Port Arthur : Wiki Commons
After nearly four decades on the shelf, the collection of pioneering University of Sydney archaeology student Maureen Byrne has finally been analysed, opening an extraordinary window into the daily lives of Australia’s most hardened convicts.
Byrne unearthed the rare artefacts from Australia’s first prisoners’ barracks at Port Arthur 35 years ago, but her untimely death at the age of twenty-four from a severe asthma attack left her findings unexamined in storage.
Now, following a new collaboration between the Port Arthur Historic Site Management Authority (PAHSMA) and the Department of Archaeology, eight current University of Sydney students recently analysed Byrne’s collection at the Port Arthur Historic site.
Through meticulously re-bagging and cataloguing Byrne’s artefacts, an unprecedented insight into the lives of Australia’s convict forebears emerged, with surprisingly incongruous items like lace-making bobbins and dollies tea sets appearing in the collection.
Researchers were able to conclude that the infamous Port Arthur site may have been the unlikely home of some of the region’s first military families, according to Senior Archaeology Lecturer and leader of the University of Sydney practicum, Dr Martin Gibbs.
“My current feeling is that there was a period of time when the barracks were occupied by military families, as there are also military buttons and even a toy brass cannon in those particular deposits,” Gibbs said.

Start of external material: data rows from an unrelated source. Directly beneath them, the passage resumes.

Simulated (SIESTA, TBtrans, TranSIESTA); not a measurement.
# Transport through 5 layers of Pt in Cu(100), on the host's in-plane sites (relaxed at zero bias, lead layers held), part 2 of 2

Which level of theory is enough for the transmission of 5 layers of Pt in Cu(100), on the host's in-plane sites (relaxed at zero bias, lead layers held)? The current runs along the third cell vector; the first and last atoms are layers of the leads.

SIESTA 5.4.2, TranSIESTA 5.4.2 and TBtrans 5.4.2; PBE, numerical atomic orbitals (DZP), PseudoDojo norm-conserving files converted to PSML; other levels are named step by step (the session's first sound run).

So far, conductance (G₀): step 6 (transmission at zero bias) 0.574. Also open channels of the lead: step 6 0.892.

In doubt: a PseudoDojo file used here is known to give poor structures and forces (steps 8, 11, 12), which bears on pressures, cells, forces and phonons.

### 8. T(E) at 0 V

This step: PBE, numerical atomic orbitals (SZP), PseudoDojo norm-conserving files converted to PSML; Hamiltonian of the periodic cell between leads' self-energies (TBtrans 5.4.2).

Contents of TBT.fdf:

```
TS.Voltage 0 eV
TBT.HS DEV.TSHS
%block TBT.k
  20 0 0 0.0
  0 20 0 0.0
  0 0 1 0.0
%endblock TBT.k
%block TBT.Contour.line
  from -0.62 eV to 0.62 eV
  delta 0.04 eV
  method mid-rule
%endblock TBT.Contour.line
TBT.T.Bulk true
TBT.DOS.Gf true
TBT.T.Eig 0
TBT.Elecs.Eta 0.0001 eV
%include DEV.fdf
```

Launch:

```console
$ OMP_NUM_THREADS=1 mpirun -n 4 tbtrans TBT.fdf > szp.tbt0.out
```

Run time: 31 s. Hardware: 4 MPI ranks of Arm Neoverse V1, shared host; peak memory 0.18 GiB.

“This makes for a very different take on Port Arthur as a ‘convict prison’ when you have women and kids living in the heart of the settlement. It really highlighted the value of us re-examining these old collections, proving that you can make significant discoveries on what is often thought of as a very well researched site.”
Archaeology Manager of PAHSMA, Dr David Roe, agreed that the long overdue investigation into Byrne’s collection marks a significant turning point in contemporary understandings of the historically important convict site.
“While there may be a limited amount of material culture that survives from the convicts themselves what does survive can inform us about how individuals and groups responded to the challenges of the strictly controlled convict lifestyle and the changes to those responses over time,” Roe said.
Among the raft of fresh insights into convict life at the barracks was the discovery of slate fragments in Byrne’s collection, suggesting the illiterate prisoners started a school for themselves. Other clues into the complexities of these prisoner’s lives were gleaned from remnants of clay pipes and animal bones, illuminating their diets and butchering techniques.
The World Heritage-listed Port Arthur historic site remains a key fixture in Australia’s colonial history, established as a secondary place of punishment for convicts who had reoffended upon their arrival in Australia from the 1830s. The infamously brutal prison earned a reputation for terror ‘worse than death’ among inmates, who were subject to both hard labour and cruel punishment.
Dr Martin Gibbs was hopeful that the Department’s recent examinations at Port Arthur could lead to further projects as researchers continue to piece together knowledge of this archaeologically rich site.
“PAHSMA and The University of Sydney consider this fieldwork as the start of a series of collaborations of this type, working out new research trajectories for the World Heritage properties under their control,” he said.
Former Dean of the Faculty of Arts, Associate Professor Ian Jack, who was also engaged to Maureen Byrne at the time of her death, was thrilled at the renewed interest in her work at the site.
“I felt I was trustee for these things for many years and I rather despaired of anything ever happening at Port Arthur that would allow the collection to be used in the way that Maureen would have wanted,” Jack said.
He believed the belated analysis of Byrne’s collection helps combat some of the touristic misnomers surrounding popular perceptions of Port Arthur.
“Nobody doubts the transcendent importance of Port Arthur but there has been a sort of convictism, which is rather more spectacular and sensational than true,” Jack said. “Archaeology is very good at giving information about people who are not individually very well documented. This comes a little bit closer to seeing them as people and humanising them.”
Caitlin Dircks, one of the newest generations of University of Sydney archaeology students to visit the Port Arthur site, noted the poignancy of completing the work of her predecessor.
“Opening boxes of beautiful or unidentified artefacts from over 30 years ago was so exciting,” said Dircks, who plans to embark on an archaeological career of her own by starting an Honours degree on the convict era of Port Arthur.
“But it was also quite sad to see this collection; to read Maureen’s notes and see the artefacts that would have been just as exciting for her, who was a similar age to us when she excavated the site in 1977,” she said.
“These would have been her interests and research if she hadn’t passed away. It was nice to know we could follow on from what she started so long ago.”